8. They bully and pick on others.
This is worse than just fighting. Usually it is caused by the child’s insecurity and low self-esteem. He needs to bully and act powerful. He is trying to hide his fear and self-doubt that are at the bottom of the behavior. Less common is a child who just likes to hurt people and control them. When this is what is going on, the child is very mentally sick.
Watch the child, his behavior, and his reactions. Does he want to be one-up and more powerful than other children? Does he get pleasure from seeing other children suffer? These are not the same and it does make a difference.

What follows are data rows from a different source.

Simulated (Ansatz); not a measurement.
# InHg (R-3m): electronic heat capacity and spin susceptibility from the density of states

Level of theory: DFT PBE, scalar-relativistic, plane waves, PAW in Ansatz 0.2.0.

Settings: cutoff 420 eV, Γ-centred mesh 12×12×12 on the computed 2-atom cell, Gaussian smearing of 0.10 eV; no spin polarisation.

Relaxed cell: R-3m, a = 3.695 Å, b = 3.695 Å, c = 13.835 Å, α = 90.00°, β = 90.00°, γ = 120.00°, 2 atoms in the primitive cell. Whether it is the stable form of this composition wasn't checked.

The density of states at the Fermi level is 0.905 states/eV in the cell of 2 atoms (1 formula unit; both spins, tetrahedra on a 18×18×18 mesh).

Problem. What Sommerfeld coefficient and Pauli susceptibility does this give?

If his need is to be one-up and in control, you can usually help. The child wants people to respect him and like him. He has picked a way that does not work. They are afraid but do not respect him or like him much. Say, “Bullying and picking on Suzie is not a good way to get the respect you want. It just makes her afraid of you and causes others not to like you. It does not get you what you want. Even those who act like they think you are a big deal are not being honest with you. They are using you to feel important. Some of them are afraid and do not want you to treat them the way you treat Suzie. You’ll have to decide whether you want to be a bully or have people like you.”
He may say he does not care whether anyone likes him. Say, “It’s your choice. I am just saying being a bully is not your best choice if you want people to like you. You have choices. If you are interested, I will think with you about some of those choices.” Be sure not to miss the chance to teach but resist the temptation to preach.